DataDog / dd-trace-dotnet

.NET Client Library for Datadog APM
https://docs.datadoghq.com/tracing/
Apache License 2.0
454 stars 140 forks source link

Memory leak when using MongoDb integration #1602

Closed tylerohlsen closed 3 years ago

tylerohlsen commented 3 years ago

Describe the bug When the MongoDb integrations are present in the dotnet-integrations.json, our memory usage slowly increases at an approximate average rate of 5MB per hour. This continues until it has accumulated enough memory for our tasks in ECS/Fargate to run out of memory and kill/restart our containers.

To Reproduce Steps to reproduce the behavior:

  1. Create a task in AWS ECS/Fargate with a .NET 5 service auto-instrumented with dd-trace-dotnet and standard dotnet-integrations.json
  2. Hook up the periodic health check to run the Ping command on the Mongo server
  3. Let the service sit idle for many days
  4. See the memory usage of the task increase over time from within CloudWatch (or other monitoring tool)

Screenshots DdTraceDotnet-MongoMemoryLeak-1

Runtime environment (please complete the following information):

andrewlock commented 3 years ago

Hi, thanks for the detailed analysis! We've just released a pre-release version of the tracer (1.28.1-prerelease) which addresses a memory leak in the native portion of the tracer. Would it be possible for you to update to the latest and see if that has an impact? If not, I'll try and reproduce it locally using the Ping command.

tylerohlsen commented 3 years ago

Excellent! I'll get that deployed to a test environment tomorrow. I should have some results by tomorrow afternoon (7/15).

tylerohlsen commented 3 years ago

Looks like that did not fix it.

DdTraceDotnet-MongoMemoryLeak-2

andrewlock commented 3 years ago

Thanks for the info @tylerohlsen, which version of the MongoDB.Driver are you using? Also, would it be possible to share the "ping" code you're using to call the mongo db? Thanks

tylerohlsen commented 3 years ago

I'm using 2.12.2

andrewlock commented 3 years ago

Hi @tylerohlsen, I'm having trouble reproducing this locally. I tried creating a simple web api that tries to load an object from a mongodb, and call that repeatedly in a loop. Left it hitting that api 10x a second, but couldn't see an appreciable increase in memory.
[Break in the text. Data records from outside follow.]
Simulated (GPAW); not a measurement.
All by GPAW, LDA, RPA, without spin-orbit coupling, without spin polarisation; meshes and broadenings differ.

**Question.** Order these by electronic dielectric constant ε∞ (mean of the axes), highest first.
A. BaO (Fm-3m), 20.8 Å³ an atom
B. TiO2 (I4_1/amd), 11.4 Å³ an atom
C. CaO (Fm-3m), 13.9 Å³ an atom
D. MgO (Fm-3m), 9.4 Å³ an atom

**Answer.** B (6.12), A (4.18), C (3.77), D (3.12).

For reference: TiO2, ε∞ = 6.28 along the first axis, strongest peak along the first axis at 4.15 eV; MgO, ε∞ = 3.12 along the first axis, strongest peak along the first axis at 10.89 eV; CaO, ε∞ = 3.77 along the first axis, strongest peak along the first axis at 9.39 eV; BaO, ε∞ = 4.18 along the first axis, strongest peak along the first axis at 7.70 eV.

I think it may be best if you could please create a support ticket by emailing support@datadoghq.com, so we can track down the problem. Please include a link to this github issue if you do. It would be especially useful if you can provide a memory dump of the problematic service, as well as code snippets. Thanks!

devbrains-com commented 3 years ago

It looks like we face the same issue.

We see the memory leak and also strange traces:

image

We tried the latest 1.28.2 release.

Any updates on that?

hiiru commented 3 years ago

I did some analysis on it last week since we noticed the issue.

Setup: CLR: .NET Core 3.1 MongoDb.Driver: 2.12.0 DataDog.Trace: 1.28.2 OS: Linux (inside docker)

Usage: API controller that executes a simple Mongo Find() query running on Linux docker in K8s. The MongoClient + MongoCollection are kept in a singleton class as recommended. MongoDb cluster is a PSA setup (Primary, Secondary and Arbiter).

Behaviour: The application grows in memory over time and doesn't report mongodb stats correctly. It looks like not all mongodb metrics are tracked, and some reported spans are weird (e.g. single webrequest with 2+ hours (sum) of isMaster checks) datadog-mongodb-weird-metrics

Note: other DataDog metrics are working fine in the same application, only mongodb is affected.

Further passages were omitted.